With regard to Knox County, a letter was provided from Lynne A. Liddington, Director of Air Quality Management to Gwen Keyes Fleming, Regional Administrator, on November 22, 2010. In that letter, Knox County first clarified the rules that are currently in effect in Knox County. The rules currently in effect in Knox County are not the SIP-approved rules, which are the rules that are Federally enforceable; the Commenter focused on the SIP-approved rules (which are the Federally-enforceable rules). Knox County's response is still relevant here because Knox County addresses two key Start Printed Page 12591concerns of the Commenter—excuse of violations by the County and citizen rights to pursue such violations. Knox County cited to Regulation 34.8, which states, “Nothing in this section shall be construed to allow the air contaminant source to violate the ambient air quality standards nor limit the authority of the Director and/or board to institute actions under other sections of these regulations.” The letter further underscored that EPA and citizen enforcement of the CAA is guaranteed by the CAA itself. Specifically, Knox County stated, “EPA is granted oversight and enforcement abilities through the Clean Air Act (CAA) Section 113 and no decision by the [Knox County Air Quality Management] Director limits EPA's authority to take enforcement action for violations of the CAA. The authority of citizens to bring enforcement suits is guaranteed by CAA Section 304.”

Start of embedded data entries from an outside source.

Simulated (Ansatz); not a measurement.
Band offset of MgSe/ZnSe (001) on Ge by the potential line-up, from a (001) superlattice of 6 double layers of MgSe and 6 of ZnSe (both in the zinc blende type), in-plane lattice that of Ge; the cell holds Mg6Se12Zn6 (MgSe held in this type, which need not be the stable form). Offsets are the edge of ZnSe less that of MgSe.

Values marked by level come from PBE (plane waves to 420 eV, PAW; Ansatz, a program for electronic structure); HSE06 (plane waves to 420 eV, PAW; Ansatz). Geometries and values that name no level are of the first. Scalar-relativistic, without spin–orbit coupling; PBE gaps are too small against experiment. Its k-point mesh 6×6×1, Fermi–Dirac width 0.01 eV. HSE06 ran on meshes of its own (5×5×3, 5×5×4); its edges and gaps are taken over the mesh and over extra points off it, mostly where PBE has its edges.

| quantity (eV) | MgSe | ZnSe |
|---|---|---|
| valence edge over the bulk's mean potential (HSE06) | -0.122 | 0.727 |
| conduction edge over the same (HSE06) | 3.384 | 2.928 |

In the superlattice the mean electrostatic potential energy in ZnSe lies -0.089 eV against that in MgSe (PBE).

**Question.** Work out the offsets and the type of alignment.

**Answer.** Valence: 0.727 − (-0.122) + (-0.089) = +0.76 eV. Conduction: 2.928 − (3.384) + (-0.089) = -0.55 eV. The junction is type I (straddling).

The letters from the State and County confirm EPA's interpretation of the SIP, i.e., that a determination of a State or County official regarding whether to pursue a violation of a SIP requirement, does not excuse that violation as a “violation,” and would not affect EPA's or a citizen's right to enforce such a violation.[2] EPA further notes, despite the fact that these rules have been approved into the SIP for many years, that the Commenter cites to no cases in which a court has interpreted these rules as a bar to EPA or citizen enforcement. For these reasons, EPA disagrees with the Commenter that these provisions may impact the enforceability of the emission reductions relied on in the maintenance plan.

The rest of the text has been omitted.